Skip to content

Latest commit

 

History

History
367 lines (250 loc) · 12.7 KB

discriminated-unions.md

File metadata and controls

367 lines (250 loc) · 12.7 KB
layout title description nav seriesId seriesOrder categories
post
Discriminated Unions
Adding types together
fsharp-types
Understanding F# types
6
Types

Tuples and records are examples of creating new types by "multiplying" existing types together. At the beginning of the series, I mentioned that the other way of creating new types was by "summing" existing types. What does this mean?

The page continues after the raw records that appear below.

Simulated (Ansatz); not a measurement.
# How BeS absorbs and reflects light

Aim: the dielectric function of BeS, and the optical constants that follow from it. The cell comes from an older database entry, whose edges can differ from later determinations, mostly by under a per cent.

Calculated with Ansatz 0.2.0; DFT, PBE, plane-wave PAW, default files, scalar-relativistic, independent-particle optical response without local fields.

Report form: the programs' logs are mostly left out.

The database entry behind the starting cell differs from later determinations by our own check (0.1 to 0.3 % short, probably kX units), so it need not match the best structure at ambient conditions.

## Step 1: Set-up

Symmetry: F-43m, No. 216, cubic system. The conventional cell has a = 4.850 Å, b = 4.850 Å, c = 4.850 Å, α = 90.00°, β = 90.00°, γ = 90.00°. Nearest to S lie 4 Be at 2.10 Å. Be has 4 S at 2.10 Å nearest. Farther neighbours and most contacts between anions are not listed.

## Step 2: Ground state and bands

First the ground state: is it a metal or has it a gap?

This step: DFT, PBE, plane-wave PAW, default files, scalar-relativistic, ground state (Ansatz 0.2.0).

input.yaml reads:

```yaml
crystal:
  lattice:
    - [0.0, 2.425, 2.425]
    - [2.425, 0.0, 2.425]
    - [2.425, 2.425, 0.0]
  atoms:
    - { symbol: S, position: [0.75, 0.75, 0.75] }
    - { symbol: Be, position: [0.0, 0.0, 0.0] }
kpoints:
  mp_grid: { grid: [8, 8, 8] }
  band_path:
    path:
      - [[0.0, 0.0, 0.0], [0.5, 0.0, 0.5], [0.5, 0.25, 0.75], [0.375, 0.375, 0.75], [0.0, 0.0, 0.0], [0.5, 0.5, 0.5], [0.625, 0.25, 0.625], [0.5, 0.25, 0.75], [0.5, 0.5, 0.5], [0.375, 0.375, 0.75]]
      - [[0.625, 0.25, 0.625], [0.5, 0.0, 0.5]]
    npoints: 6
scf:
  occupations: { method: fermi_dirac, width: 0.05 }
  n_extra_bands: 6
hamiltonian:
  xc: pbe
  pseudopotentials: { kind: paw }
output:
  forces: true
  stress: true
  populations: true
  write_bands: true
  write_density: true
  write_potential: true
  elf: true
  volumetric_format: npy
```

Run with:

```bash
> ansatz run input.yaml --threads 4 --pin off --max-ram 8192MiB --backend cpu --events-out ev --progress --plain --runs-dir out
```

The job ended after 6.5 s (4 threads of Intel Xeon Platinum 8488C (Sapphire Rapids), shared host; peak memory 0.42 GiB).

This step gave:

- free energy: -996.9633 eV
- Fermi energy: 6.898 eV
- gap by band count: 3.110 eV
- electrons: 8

Well, let's say that we want to define a function that works with integers OR booleans, maybe to convert them into strings. But we want to be strict and not accept any other type (such as floats or strings). Here's a diagram of such as function:

function from int union bool

How could we represent the domain of this function?

What we need is a type that represents all possible integers PLUS all possible booleans.

int union bool

In other words, a "sum" type. In this case the new type is the "sum" of the integer type plus the boolean type.

In F#, a sum type is called a "discriminated union" type. Each component type (called a union case) must be tagged with a label (called a case identifier or tag) so that they can be told apart ("discriminated"). The labels can be any identifier you like, but must start with an uppercase letter.

Here's how we might define the type above:

type IntOrBool = 
  | I of int
  | B of bool

The "I" and the "B" are just arbitrary labels; we could have used any other labels that were meaningful.

For small types, we can put the definition on one line:

type IntOrBool = I of int | B of bool

The component types can be any other type you like, including tuples, records, other union types, and so on.

type Person = {first:string; last:string}  // define a record type 
type IntOrBool = I of int | B of bool

type MixedType = 
  | Tup of int * int  // a tuple
  | P of Person       // use the record type defined above
  | L of int list     // a list of ints
  | U of IntOrBool    // use the union type defined above

You can even have types that are recursive, that is, they refer to themselves. This is typically how tree structures are defined. Recursive types will be discussed in more detail shortly.

Sum types vs. C++ unions and VB variants

At first glance, a sum type might seem similar to a union type in C++ or a variant type in Visual Basic, but there is a key difference. The union type in C++ is not type-safe and the data stored in the type can be accessed using any of the possible tags. An F# discriminated union type is safe, and the data can only be accessed one way. It really is helpful to think of it as a sum of two types (as shown in the diagram), rather than as just an overlay of data.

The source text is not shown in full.